One in three of Bangladesh’s 170 million people is aged between 10 and 24 years, and the country is well in place to reap the benefits of this demographic dividend; or so we hear. However, challenges are manifold, including how we think the “youth” feels about what they should be focusing on. While I work with adolescents and youth every day, reaching about 1.5 lakh youngsters through BRAC’s skills training programme, I hear many stories of struggles. Addressing these struggles may just be the key in arming the youth for the future. A formal youth panel discussion has given me some much-needed perspective in this regard.
The panel discussion, with nine young panelists from various socioeconomic backgrounds, was organised by BRAC Skills Development Programme to mark the World Youth Skills Day in July. The participants comprised of project-based-training graduates employed in informal jobs, technical and vocational trainees and graduates, as well as university students. The questions that the youth raised, if taken into account, can help address the challenges associated with enabling them to be ready for the next frontier.

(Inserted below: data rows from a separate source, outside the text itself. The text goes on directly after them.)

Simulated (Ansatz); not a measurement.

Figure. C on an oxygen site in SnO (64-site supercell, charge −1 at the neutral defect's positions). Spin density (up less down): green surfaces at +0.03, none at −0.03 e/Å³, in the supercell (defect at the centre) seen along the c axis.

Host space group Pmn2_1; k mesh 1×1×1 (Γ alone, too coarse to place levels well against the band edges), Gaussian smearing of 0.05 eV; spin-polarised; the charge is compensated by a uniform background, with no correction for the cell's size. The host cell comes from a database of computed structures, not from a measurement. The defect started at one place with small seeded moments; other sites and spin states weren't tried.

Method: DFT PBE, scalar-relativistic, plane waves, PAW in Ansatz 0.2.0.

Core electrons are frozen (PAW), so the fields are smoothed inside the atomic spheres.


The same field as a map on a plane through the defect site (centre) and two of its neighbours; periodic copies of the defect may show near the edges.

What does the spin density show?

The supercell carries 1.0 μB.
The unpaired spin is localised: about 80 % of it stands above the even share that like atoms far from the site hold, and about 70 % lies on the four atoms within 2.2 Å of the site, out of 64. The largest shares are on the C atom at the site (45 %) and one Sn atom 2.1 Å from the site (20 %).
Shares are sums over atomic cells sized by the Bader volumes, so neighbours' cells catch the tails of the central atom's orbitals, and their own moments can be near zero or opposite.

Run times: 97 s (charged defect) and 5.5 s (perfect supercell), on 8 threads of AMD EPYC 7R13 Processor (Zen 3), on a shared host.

Class struggle and the fourth industrial revolution
It was very clear to us from the beginning of the panel discussion that institute-based technical and vocational training graduates, informal training graduates and mainstream undergraduate students have very different needs. While Rubel (not his real name), a mobile phone repair technician, was asking where he might find relevant information to enhance his technical skills, undergrad student Arif talked about the challenges they faced in staying relevant in a world where artificial intelligence (AI) and machine learning are gaining more significance every day.
So, the next question that Rubel asked was an obvious one: “What happens to us when the machines take over?” and his question led to a deafening silence that was felt by all, as we understood that the existing education system is an example of the class struggle in Bangladesh. This is more apparent in Dhaka, where a disadvantaged child hardly has the opportunity to seek formal education, where they will at least be able to learn about AI but cannot—due to lack of access and financial support. Unless we look at this challenge through an equity lens, we will never be able to answer Rubel’s question.
Humayun, an HR major student, observed that although human resource management was a popular field of study, human work may soon be replaced by advanced technology, providing a holistic analysis of the situation. However, this will also decrease the need for HR professionals.
The struggle is more prominent for Ishita, a girl who comes from a disadvantaged background and wants to be a motor-cycle mechanic. She has been told that she is not fit for this occupation.
Rokeya faces a different kind of dilemma: as a person with disability, she needs a wheelchair to reach her workplace. Rokeya said people with disabilities face additional stigma and are perceived to be less competent because of their disability. Even if the educational institutions offer access, she is unsure if she will be able to get a job sitting on a wheelchair. So, women and girls and those with disabilities have to struggle on multiple additional layers.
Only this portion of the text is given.